10.19.2005

Whiners within the Comfort Zone and the Russian Friends without

In the internet cafe, the Stanford enclave in the Academy, I finally had it with the group. Iris has been complaining about the injustices she currently faces in pursuing an internship at the World Bank, and I support her wholeheartedly in her effort to scream at the heavens until someone gives her what she deserves (because she does). Not the others, necessarily. Obviously, Moscow isn't Istanbul. It's just...plain shittier, and there's nothing Sasha, Masha, or Pasha can do about it. But Stanford students have to vent about everything because that's what intelligentsia are entitled to do. I'm an intellectual; I'm not part of intelligentsia. Intelligentsia sees the world as a ball of clay in their hands, for their moulding and critique; I see myself as part of the whole. I blew up at the intelligentsia today, and I don't care if they listened. I said what I meant, and it's what I strive to do in life: If you don't like it, change it; if you can't, then adapt to it.
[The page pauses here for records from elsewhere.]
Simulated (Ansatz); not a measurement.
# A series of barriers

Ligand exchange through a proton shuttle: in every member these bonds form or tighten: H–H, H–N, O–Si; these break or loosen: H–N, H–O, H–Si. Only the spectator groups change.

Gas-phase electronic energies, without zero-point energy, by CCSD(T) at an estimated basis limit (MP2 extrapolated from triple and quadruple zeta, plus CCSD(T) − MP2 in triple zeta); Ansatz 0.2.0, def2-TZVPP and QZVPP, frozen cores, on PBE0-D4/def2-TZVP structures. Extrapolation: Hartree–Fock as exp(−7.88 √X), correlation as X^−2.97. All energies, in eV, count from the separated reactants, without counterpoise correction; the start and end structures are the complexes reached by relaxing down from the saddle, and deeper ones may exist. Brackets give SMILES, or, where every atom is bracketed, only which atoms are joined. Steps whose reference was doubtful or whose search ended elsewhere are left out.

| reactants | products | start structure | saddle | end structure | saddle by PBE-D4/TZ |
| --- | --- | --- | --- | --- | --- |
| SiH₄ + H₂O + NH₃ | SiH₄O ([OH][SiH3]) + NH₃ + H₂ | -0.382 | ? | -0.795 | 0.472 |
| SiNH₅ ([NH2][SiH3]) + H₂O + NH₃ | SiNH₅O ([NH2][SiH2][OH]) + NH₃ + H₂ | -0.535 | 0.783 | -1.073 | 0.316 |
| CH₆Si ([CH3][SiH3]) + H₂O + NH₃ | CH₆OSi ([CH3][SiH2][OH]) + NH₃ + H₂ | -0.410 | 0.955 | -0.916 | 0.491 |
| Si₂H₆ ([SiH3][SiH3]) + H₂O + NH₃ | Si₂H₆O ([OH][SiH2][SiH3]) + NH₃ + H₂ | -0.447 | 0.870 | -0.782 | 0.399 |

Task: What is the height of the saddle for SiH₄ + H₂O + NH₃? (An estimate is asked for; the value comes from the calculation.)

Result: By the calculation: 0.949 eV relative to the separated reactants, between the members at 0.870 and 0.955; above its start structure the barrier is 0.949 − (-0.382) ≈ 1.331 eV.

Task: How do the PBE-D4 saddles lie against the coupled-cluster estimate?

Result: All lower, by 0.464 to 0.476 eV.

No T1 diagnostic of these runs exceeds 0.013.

I posed a question: Did you expect to be happy here? I didn't come here for a vacation, I didn't come here to be happy. Happy is cuddling with Bubble in bed, not obsessing over the absent. Happy is drinking with people that'd die for me and I for them, not those that don't pay up. Happy is baseball in the open, not Tai-Chi in the Metro sardine can. Russia has never been a happy place. Happy is a bonus here, and I embrace it on every street corner where I find it.
I came to get out of my comfort zone. So far, I've been too conservative. Maybe I don't whine enough. When the online lectures didn't work, I dropped the class. When 3 people got the chance to teach English to Russian students and I didn't, I didn't bug Sasha. Iris is right, nothing gets done here unless you cry to everyone you know until someone listens and gives you what you want. What I want is a young Russian friend. But I wasn't about to cry and whine to get me one. (Can you feel a happy ending coming?)
In the sports complex of MGIMO, sitting against the wall facing four ping-pong tables, I felt like the new FOB kid from 13 years ago waiting courtside to be picked up for basketball. I was afraid to ask people to play, I was afraid of not understanding what they are saying, I was afraid to go find the office where I could rent a paddle and a ball for 80 rubles, I was afraid to suck in front of Russians. Step outside the comfort zone...here we go. A 16-year-old freshman Sasha asked me if I wanted to play with him. How can I refuse? We started playing. Playing turned into talking. Talking turned into exchanging phone numbers and promises that we'll do this again next Tuesday. Outside of the comfort zone isn't so bad, even if I can't understand half of what he said. As the sun set, I asked him if he was taking the Metro. He flashed a smile and shook his head, "No, in a car." O MGIMO, you Garvard of Russia.
An extra voice reverberated in the apartment when I got back an hour later. Zhenya, the mucisian-linguist and my host sister (get this) Zhenya's brother, came over again. We talked about music and languages, laughed over the poorly written Russian-Chinese phrase book. He taught me some guitar and I taught him some Chinese. There was no time for reading polisci papers in English, no time to think about useless thoughts and feelings in the comfort zone.